They will then be sent for analysis to designated labs.

The group says: "Based on the analysis of the sample results as well other information and materials collected by the team, the ( fact-finding mission) will compile their report for submission to the States Parties to the Chemical Weapons Convention for their consideration."

The samples were taken in connection with allegations that chemical weapons were used there on April 7th.

That attack killed more than 40 people and injured dozens more - with some estimates putting the death toll as high as 70.

The US, UK and France launched military strikes on Syria following the suspected attack.

The issues in Syria are top of the agenda at the UN Security Council meeting in Sweden this weekend.

Speaking from there, the United Nations Secretary-General António Guterres said: "I think we need in Syria essentially two things.

"First, to understand that there is no military solution but that the situation is political.

"The way for a political solution is known: it is the resolution of the Security Council number 2254, with a communiqué in Geneva, and it is through the intra-Syrian talks between government and opposition to be able to overcome differences that exist.


UN Secretary-General António Guterres and the 15 members of the United Nations Security Council in Backåkra, Sweden | Image: Moa Haeggblom

"And the second thing is that we really need to find a way - in relation to violations to international law that the use of chemical weapons represent - we need to find a way... we need accountability.
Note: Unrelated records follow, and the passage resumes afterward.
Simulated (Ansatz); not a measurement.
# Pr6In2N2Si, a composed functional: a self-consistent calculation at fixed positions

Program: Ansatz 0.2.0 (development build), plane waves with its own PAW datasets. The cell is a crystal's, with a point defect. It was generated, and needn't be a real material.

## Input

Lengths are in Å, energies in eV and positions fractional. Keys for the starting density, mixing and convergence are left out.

"We cannot go on living with impunity in relation to what has been happening with weapons that should have disappeared from the face of the world."

In response to a question on whether the 15-member Security Council had a roadmap for a solution to end the conflict, Mr Guterres said that "everything" needed to be put on track, and there was "still a long way to go" to achieve unity.

He is hosting a retreat for council members in the home of his predecessor in the 1950s, Dag Hammarskjöld, who was killed in a plane crash in 1961.